In politics, as in sports, loyalty is imperative once a person declares his or her allegiance to a team. True devotees hate “fair-weather fans.” If you grew up on the North Side of Chicago, you probably root for the Cubs—as your parents did before you and your children will after you—despite the Cubs' century- long losing streak. Fans may admit that rival teams possess more attractive qualities (exciting players, a more stimulating style of play, greater physical or mental toughness), but team loyalties tend not to be rooted in these types of evaluations. Instead, fans' allegiances develop out of regional, cultural, and familial traditions.

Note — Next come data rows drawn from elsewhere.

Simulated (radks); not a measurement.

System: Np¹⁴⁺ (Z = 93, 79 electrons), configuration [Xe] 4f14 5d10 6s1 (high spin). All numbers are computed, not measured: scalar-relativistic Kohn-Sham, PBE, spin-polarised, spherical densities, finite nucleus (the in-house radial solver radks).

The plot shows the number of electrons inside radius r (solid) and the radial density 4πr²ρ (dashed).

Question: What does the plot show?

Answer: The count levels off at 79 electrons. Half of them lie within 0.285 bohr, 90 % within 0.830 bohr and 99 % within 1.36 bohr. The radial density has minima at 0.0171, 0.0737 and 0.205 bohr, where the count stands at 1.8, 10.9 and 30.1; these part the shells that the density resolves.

At the end of every season, frustrated fans of teams such as the Chicago Cubs feel like giving up on their franchise. They feel as though they simply cannot bear the pain of supporting such an awful team for another year. But the next season, when springtime rolls around, they find themselves right back in the stands cheering for their team and hoping once more that this might be their year. When it comes down to it, they simply cannot bring themselves to root for someone else. They grew up as fans of the team and they will probably always root for their team, because it is part of who they are. When they don their sweat-stained Cubs cap, they feel a connection to their family, their community, and the generations of Cubs fans who suffered before them. When the team occasionally wins a game, it feels like a personal victory, and when they lose a game, it feels like a personal loss. The team's embarrassments are their embarrassments, and when they discuss sports with others, they refer to the team as “we,” as in “We lost again.”
Readers familiar with identity research may recognize these attributes. To refer to one's group as “we,” to feel wins and losses for one's group as wins and losses for the self, and to experience group embarrassments as personal embarrassments are all tell-tale signs of social identification (Greene, 1999).
In other words, part of a fan's identity is wrapped up in his or her sense of association with the team. Even if fans evaluate rival teams more positively than their own, their team identity is part of who they are, for better or worse.
Like identification with a sports team, identification with a political party entails much more than being fond of or agreeing with a party. It means seeing one's self as a Republican or a Democrat. Although the concepts of attitude and identity are often used interchangeably in the political science literature, attitudes toward parties are nonetheless conceptually distinct from identification with a party (Green, Palmquist, & Schickler, 2002; Groenendyk, 2012; Rosema, 2006). Whereas attitudes are evaluative in nature (Eagly & Chaiken, 1993), identities are rooted in self-conceptualization (Monroe, Hankin, & Vechten, 2000).1 In short, an important distinction exists between liking and being. In fact, this was the reason for conceptualizing partisanship as an identity in the first place (see Campbell, Converse, Miller, & Stokes, 1960; Campbell, Gurin, & Miller, 1954).
I n characterizing the relation of individual to party as a psychological identification we invoke a concept that has played an important if somewhat varied role in psychological theories of the relation of individual to individual or of individual to group. We use the concept here to characterize the individual's affective orientation to an important group object in his environment.... We have not measured party attachments in terms of the vote or evaluation of partisan issues because we are interested in exploring the influence of party identification on voting behavior and its immediate determinants. When an independent measure of party identification is used it is clear that even strong party adherents at times may think and act in contradiction to their party allegiance (Campbell et al., 1960, pp. 122-123).
The distinction between attitude and identity plays out in important ways as we observe public opinion and political behavior. Being part of one's selfconcept, an identity is something one is motivated to defend. Like our sports team loyalties, we tend to inherit our party identities from our families and our communities, and party images are often interwoven with our understanding of local culture and history. For many years, being a “true Southerner” meant being a Democrat, almost regardless of one's issue positions, and this is only one of numerous examples in which regional, cultural, racial, religious, and occupational identities have become entwined with party identification. Because party identity has such deep roots, change does not come easily. Like
the sports fans described earlier, partisans may find that their political attitudes increasingly conflict with their identity, yet they continue to feel the pull of their party. Whether this pull is sufficient to compel continued loyalty depends on the strength of one's competing motives.